Tonight’s YouGov poll for the Sunday Times has topline figures of CON 39%, LAB 42%, LDEM 9%. It’s the first time a poll has shown Labour back in the lead since the Conservatives moved ahead in the polls after the veto. Usual caveats apply – it could be that the brief Conservative boost in the polls has now started to recede… or it could be an outlier. Certainly today’s ICM poll for the Sunday Telegraph (see post below) showing a six point Tory lead doesn’t suggest that the veto bounce is subsiding. We’ll have a better idea next week when we see both the YouGov daily polls for the Sun, plus the monthly Populus poll for the Times (and possibly the ICM/Guardian poll, assuming they aren’t going to do it over Christmas weekend!).

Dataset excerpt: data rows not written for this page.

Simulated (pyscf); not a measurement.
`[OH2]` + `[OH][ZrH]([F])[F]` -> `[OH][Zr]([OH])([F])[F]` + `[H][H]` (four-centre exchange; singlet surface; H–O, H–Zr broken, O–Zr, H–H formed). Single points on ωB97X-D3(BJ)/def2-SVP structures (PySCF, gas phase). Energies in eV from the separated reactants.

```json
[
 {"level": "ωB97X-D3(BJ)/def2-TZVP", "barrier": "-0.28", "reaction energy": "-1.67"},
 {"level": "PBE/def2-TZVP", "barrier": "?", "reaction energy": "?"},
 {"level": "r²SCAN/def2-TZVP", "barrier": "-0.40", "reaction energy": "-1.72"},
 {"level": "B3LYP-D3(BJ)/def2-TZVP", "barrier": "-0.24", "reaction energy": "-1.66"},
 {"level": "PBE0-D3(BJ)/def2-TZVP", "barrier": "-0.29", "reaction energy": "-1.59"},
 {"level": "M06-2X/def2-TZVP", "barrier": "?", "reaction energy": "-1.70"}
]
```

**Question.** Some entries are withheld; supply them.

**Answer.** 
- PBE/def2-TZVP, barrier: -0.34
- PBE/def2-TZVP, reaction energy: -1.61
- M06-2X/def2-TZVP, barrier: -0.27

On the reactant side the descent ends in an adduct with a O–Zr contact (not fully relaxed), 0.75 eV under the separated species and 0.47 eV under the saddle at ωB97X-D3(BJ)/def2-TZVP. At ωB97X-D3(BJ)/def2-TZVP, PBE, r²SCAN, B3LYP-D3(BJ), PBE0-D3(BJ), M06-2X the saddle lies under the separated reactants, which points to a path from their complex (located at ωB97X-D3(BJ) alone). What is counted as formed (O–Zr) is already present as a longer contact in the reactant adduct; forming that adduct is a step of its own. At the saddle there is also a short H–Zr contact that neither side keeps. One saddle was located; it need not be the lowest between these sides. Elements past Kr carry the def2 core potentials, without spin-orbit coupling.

While I am here, I expect less frequent visitors will be asking why there is such a difference between ICM and YouGov’s figures, or more specifically, why there is such a difference between their Labour figures, as their figures for Conservatives support are almost identical. While some of this is probably normal random variation, and either an outlier against Labour from ICM or an outlier in favour of Labour from YouGov (or both!), part of this is also due to methodological differences. The most important of these are that ICM weights people by their likelihood to vote while YouGov does not, and YouGov ignores people who say they don’t know how they will vote while ICM reallocates a proportion of them based on how their voted at the 2010 election. There may also be less quantifiable differences in their weighting and sampling, but the upshot is that ICM tend to show some of the worst scores for Labour of all the polling companies, while YouGov tend to show some of their better scores (and the opposite with the Lib Dems – ICM invariably give the Lib Dems their best scores, YouGov tend to give them their worst).
I’ll do a full report on rest of the questions in the YouGov/Sunday Times poll tomorrow.